The masterplanner of the South Bank Centre says a proposal to site buildings under a 5.3 ha sloping park offers a good way forward, although other options are still on the table.

Speaking for the first time on the new proposal, architect Rick Mather described it as excellent. The option was added in September to four other options in the masterplan brief published in May.

The fifth option would locate a concert hall, a national film centre and shops on the site of the Hungerford car park, facing Belvedere Road. A 5.3 ha park, sloping up from the riverbank over the buildings to a height of three storeys would be created by extending the Jubilee Gardens to the new Hungerford Bridge. New buildings may protrude through the park.

Mather said: "The National Film and Television School and the Museum of the Moving Image and the British Film Institute all need space that does not need light, or cannot take light. Above them you could have this fabulous, bigger park that would be the right scale for the London Eye."

Mather has ruled out option one in the masterplan brief, which implied no development on the Hungerford car park site. This involved refurbishing the 1960s arts buildings and locating a national film centre close to them on the Waterloo site.

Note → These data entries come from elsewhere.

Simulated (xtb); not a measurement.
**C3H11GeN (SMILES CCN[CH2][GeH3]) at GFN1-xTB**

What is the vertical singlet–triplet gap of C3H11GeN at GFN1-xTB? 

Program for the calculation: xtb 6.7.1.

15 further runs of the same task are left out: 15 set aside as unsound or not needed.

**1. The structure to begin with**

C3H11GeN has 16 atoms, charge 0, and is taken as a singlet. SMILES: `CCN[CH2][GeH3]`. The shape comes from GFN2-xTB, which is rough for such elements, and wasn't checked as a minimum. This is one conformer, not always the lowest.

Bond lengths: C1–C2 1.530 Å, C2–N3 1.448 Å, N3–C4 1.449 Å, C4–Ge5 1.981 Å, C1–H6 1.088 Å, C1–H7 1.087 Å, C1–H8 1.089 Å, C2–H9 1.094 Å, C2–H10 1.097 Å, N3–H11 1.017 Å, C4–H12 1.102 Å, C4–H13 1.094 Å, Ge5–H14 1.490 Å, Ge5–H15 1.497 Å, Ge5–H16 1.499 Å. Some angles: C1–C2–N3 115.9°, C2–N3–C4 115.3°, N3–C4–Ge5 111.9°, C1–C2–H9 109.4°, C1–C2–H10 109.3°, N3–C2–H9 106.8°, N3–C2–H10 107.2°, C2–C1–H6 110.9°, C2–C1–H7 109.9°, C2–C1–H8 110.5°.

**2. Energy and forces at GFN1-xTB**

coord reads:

However, he says options two, three and four are still under consideration. They are:

  • Option two: locate a national film centre on the Hungerford site
  • Option three: demolish the 1960s arts buildings and replace them on the Hungerford site, and split a national film centre between the Waterloo and Hungerford sites
  • Option four: demolish the 1960s buildings and replace them on the Hungerford site. Build a national film centre on the Waterloo site.
The Arts Council this week awarded £900 000 to the development of the South Bank masterplan.

Quantity surveyor EC Harris has been commissioned to produce a cost study on the refurbishment of the 1960s arts buildings. Rick Mather Architects will publish its verdict on the masterplan options in January, and another public consultation will follow.